A derelict former museum submarine in Charleston Harbor is likely experiencing its final years afloat. But the question of what will happen to the World War II-era vessel remains unanswered.
Officials at Patriots Point Naval and Maritime Museum have warned since 2012 that they can no longer maintain the USS Clamagore after more than 35 years, nor possess the resources for the comprehensive repairs the submarine needs. A longshot effort by a nonprofit to relocate the vessel to Tennessee also never really got past the conceptual stage, according to museum executive director Mac Burdette.
“As much as we would love to see that happen, we don’t see any hope that is going to occur,” Burdette told South Carolina Radio Network.
An environmental consulting group visited the Clamagore last month to see the extent of cleanup it needs before it can be either sunk to create an artificial reef or transported to Brownsville, Texas for scrap metal. The company will present its report within the next three weeks.

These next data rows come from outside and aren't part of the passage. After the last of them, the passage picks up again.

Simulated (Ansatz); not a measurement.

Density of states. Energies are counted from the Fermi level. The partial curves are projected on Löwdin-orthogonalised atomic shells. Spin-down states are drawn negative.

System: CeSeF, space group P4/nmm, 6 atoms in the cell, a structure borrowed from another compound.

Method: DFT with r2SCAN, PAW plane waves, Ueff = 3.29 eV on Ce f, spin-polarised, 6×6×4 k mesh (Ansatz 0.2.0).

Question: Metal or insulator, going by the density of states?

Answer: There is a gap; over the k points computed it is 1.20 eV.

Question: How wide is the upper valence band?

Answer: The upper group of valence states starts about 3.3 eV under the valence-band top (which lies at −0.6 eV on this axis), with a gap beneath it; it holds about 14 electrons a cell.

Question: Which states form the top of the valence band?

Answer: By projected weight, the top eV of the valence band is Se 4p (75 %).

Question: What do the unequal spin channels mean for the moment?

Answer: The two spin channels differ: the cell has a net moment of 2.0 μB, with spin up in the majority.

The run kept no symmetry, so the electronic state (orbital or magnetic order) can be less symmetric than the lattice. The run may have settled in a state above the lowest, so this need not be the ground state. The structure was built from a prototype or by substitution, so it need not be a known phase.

Burdette said museum officials would prefer to see the sub turned into a reef, preferably off South Carolina’s coast. However a Florida city has expressed its willingness to pay the entire cost to sink the vessel off its own shores. That city has not yet been publicly identified.
“We all would like to see her go to a future use that’s still going to benefit this country,” he said. “And there’s pride in that.”
At issue will be the cost. The Clamagore requires an extensive removal of hazardous chemicals, asbestos and equipment before it can be placed along the ocean floor. While the formal estimate is still underway, museum officials are using a ballpark figure of roughly $3 million to sink it off South Carolina. Burdette said Patriots Point is working with the state Department of Natural Resources to see what other funding sources are available for the museum.
The Florida option would be less costly for the museum, but city councilmembers there are also awaiting the formal estimate before approving any funding. Whatever option the Patriots Point board chooses must also be approved by the US Navy.
Burdette said a final decision is needed soon, however, and preferably within the next year. While the Clamagore is still able to sit at a dock near other museum ships, Patriots Point officials worry it could sink should a major hurricane hit the Charleston area again.
“Another Hurricane Hugo could very easily fill her full of water and down she’d go,” he said. “Then we not only have a problem of raising her, but we probably have an environmental issue to deal with, as well.”